Wednesday, April 22, 2015

Monument Rocks

This morning when we woke up and looked out our back bedroom window, we saw that we were surrounded by a flock of turkeys. There were about 12 turkeys, two toms with their tails fanned, and the rest hens. (I'm taking this picture through the screen.)

To the side of us was this group of hens.

When we got to the park yesterday, the office was already closed so this morning we stopped in to learn about park attractions, get a park map and ask for directions to Kansas' geo-site, Monument Rocks. Meet Larry and Patsy. Patsy runs the office, I'm not sure what Larry does but he knew a lot about the park and the surrounding area. 

In the office was this wonderful Snowy Owl.

Monument Rocks are 18 miles from the park down some pretty basic roads. Imagine you are a pioneer traveling west across Kansas to the Rockies following the Smoky Hill Trail. As you cross Kansas all you see is the landscape shown above (ignore the truck and petroleum tanks on the left).

As we travelled this road I wasn't going fast enough so I pulled over to let the pickup pass. There he goes!

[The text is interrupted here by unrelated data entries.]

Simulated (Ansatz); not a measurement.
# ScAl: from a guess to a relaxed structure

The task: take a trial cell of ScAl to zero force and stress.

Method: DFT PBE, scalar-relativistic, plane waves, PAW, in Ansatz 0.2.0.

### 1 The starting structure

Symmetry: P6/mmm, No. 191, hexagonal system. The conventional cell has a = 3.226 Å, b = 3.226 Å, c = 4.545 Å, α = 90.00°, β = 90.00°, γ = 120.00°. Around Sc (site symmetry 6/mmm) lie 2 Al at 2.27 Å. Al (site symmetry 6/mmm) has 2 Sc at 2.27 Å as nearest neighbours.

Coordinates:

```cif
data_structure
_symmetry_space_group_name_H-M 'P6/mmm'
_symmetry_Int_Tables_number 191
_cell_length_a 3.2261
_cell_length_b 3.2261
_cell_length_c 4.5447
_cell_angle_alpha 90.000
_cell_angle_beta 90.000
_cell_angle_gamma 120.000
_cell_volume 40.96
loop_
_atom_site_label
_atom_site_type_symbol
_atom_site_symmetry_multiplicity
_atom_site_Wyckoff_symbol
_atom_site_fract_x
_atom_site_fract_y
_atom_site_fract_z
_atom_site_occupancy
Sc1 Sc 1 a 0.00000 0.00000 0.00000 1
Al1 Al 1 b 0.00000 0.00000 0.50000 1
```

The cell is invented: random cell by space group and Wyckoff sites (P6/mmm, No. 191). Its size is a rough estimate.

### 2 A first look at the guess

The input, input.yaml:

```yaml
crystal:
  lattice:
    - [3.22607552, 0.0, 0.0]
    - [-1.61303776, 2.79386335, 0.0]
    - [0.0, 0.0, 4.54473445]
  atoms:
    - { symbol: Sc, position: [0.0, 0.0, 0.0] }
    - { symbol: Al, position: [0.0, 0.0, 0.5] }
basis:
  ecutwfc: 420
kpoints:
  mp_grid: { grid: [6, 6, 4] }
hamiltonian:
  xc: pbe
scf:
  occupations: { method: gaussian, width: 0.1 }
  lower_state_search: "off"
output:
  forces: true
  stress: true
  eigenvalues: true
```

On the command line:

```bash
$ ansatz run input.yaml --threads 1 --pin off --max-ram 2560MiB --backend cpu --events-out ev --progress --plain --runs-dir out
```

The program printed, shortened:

As we approached Monument Rocks we pass herds of free-range cattle on a pretty flat terrain.

All of a sudden, up pops these Monument Rocks, also know as the Chalk Pyramids, sentinels demonstrating the awesome power of wind and water erosion

All right class, by now you know that during the Cretaceous period an inland ocean once inundated central North America. 

Ninety million years ago, the North American Plate slowly converged with the Pacific Plate, causing the central area of the continent to sag. Waters from the Arctic Ocean and the Gulf of Mexico gradually coalesced within the newborn trough. This Western Interior Seaway extended 600 miles from the embryonic Rockies east to the Appalachians, and at least 3,000 miles north to south. Geologists describe this as one of the greatest epicontinental seas of all time, on average 500 feet deep and characterized by a placid, tropical environment. 

As the Cretaceous period closed, the growth of the Rocky Mountains elevated the land surface of North America and forced the Western Interior Seaway to retreat. In its wake lay a vast, relatively thick sequence of sedimentary rock composed predominately of shale, chalky limestone, and chalk. For 65 million years a steady siege of erosion, initially by streams, and then through the action of wind, created isolated islands of the chalk-rich Monument Rocks.  95% of Monument Rocks is chalk, quite similar in composition to the famed White Cliffs of Dover of southern England.

Most recently, the Smoky Hill River, wind and rain have eroded the chalk deposits, creating bluffs and outcroppings and exposing some of the best fossils that have been found anywhere in the world. Many of the fossils found in this area are now on display in museums around the world.

Of course, Mr. Spock found these examples of wind erosion fascinating.

He was surprised that they were so big.

Spock loved being in the middle of this famous spot in Kansas, one of the landmarks used by the pioneers as they travelled west.

Some more pictures of these stunning rock formations.



Maybe you can just see Frederick at the base of the formation - lower center left.

There's Frederick.

We are wearing our windbreakers because the wind, which did much of the erosion, was continuing to blow and it was in the 50s (it was 36 when we woke this morning).


We wanted to see some of the fossils that have been found at this site and we were told that the Keystone Gallery, located back on the highway, would have some on display. We found this sign and after driving through many major dips in the road, which would fill with water in the rain, we made our way back to the highway.


Along the way we passed this cemetery which had recent graves. The letters of the sign are fused chain links.


Here we are at the closed Keystone Gallery. Frederick tried to call for an appointment but all he got was a voice message.

Here is a picture of Pteranodon (Tur-an-o-don), one of the largest known flying reptiles, with a wingspan over 20 ft. It existed during the late Cretaceous period of North America in present day Kansas.

Back in Lake Scott State Park there was another interesting feature to visit.

El Quartelejo (also El Cuartelejo - Spanish Spelling) was believed to be built in the 1600s by a group from the Taos and Picuris Pueblo Indians, fleeing Spanish rule in search of a new home among the Prairie Apache. Known as the Quartelejo Apache, they constructed pueblos and cultivated crops using a system of irrigation ditches from a near-by spring, the same springs that feed the current Lake Scott. They lived here for nearly twenty years before returning to their homes in the south. 

During the years that followed, the pueblo was occupied by members of other nations with the last known Indians around 1706. The Spanish and French occasionally occupied the structure as a frontier outpost during the 18th century. However, after 1763 and the French retreat from the area, the pueblo was abandoned. Eventually, its walls decayed and the structure was buried by wind drifted soil.

In the mid-1890s, the Pueblo ruins were discovered and excavated by two professors from the University of Kansas. The ruins, together with the recovered artifacts, stone and bone tools, ornaments and pottery shards, led to the identification of this site as that of the historic El Cuartelejo, believed to be the northernmost pueblo in North America.